Tuesday 13 November 2018

Blessed Planners Demand Flammable Cladding



A home owner in Mehstead has been told to rip the cladding off his new self-catering holiday property because it can’t catch fire and is too long-lasting to be sustainable.

Blessed Officers told members last week that the fake timber was a pale imitation of the real thing. “The local building vernacular of the Broads features dilapidated and rotting structures requiring constant maintenance” said one, “and their gradual decay complements our policy of managed decline.”

“The use of materials which will still be around in 20 years is considered inappropriate”, the Blessed Spokesperson continued. “Our policy that materials must be ‘high quality and sustainable’ obviously means ‘must rot and fall apart quickly’, and we’re confident that the planning appeal inspector will agree - despite us having already lost an appeal on uPVC windows last year.”

Officers went on to say that they’d looked at the price of renting out the house and that the £13,000 cost of replacing the cladding would easily be funded by next summer’s income, in fact by their reckoning the building will already have paid for itself by then. [The same officers have worked out the business case for building the AxleBridge Visitor Centre].

Blessed opinions were divided. “You can’t even see the cladding from the river, it’s 75 metres away” pointed out voice of reason Tommy Vicarson, but was pooh-poohed by Blessed Vice Chairman Dick Bilson. “You don’t even own a boat” he said. “I’ve got a boat and I can see the difference with my eyes shut. Anyway, the owner can obviously afford to replace the cladding, it will only cost the price of a round of drinks in a Mongolian brothel”. 

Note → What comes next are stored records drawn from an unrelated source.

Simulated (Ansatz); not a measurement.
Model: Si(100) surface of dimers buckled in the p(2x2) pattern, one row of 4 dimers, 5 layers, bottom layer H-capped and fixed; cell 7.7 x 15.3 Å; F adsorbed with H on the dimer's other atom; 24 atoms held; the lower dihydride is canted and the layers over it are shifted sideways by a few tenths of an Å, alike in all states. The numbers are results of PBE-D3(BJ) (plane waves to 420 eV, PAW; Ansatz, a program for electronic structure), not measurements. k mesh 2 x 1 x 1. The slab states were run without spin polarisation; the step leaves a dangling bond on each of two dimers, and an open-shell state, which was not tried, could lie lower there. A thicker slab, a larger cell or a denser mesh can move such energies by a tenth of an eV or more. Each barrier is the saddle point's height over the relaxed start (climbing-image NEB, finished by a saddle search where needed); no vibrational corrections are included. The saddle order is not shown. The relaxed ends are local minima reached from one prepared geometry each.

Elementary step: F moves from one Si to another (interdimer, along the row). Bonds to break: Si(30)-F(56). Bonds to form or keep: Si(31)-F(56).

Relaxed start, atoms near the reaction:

Blessed Chair Temper Turtle said that if the Authority allowed the cladding to stay then the Broads would descend into “planarchy”, where giant ‘temporary’ structures could still remain after 3 years without enforcement action, or huge visitor centres could be erected on riverside farmland against every conceivable policy.  Bilson agreed. “We can’t have the integrity of our planning department compromised” he said, with a straight face. 

Henna Larson apologised for the Authority’s incompetence and advised the applicant to appeal. “It’s just bloody amateur hour here every time” she said, as her familiar nodded in agreement from the floor.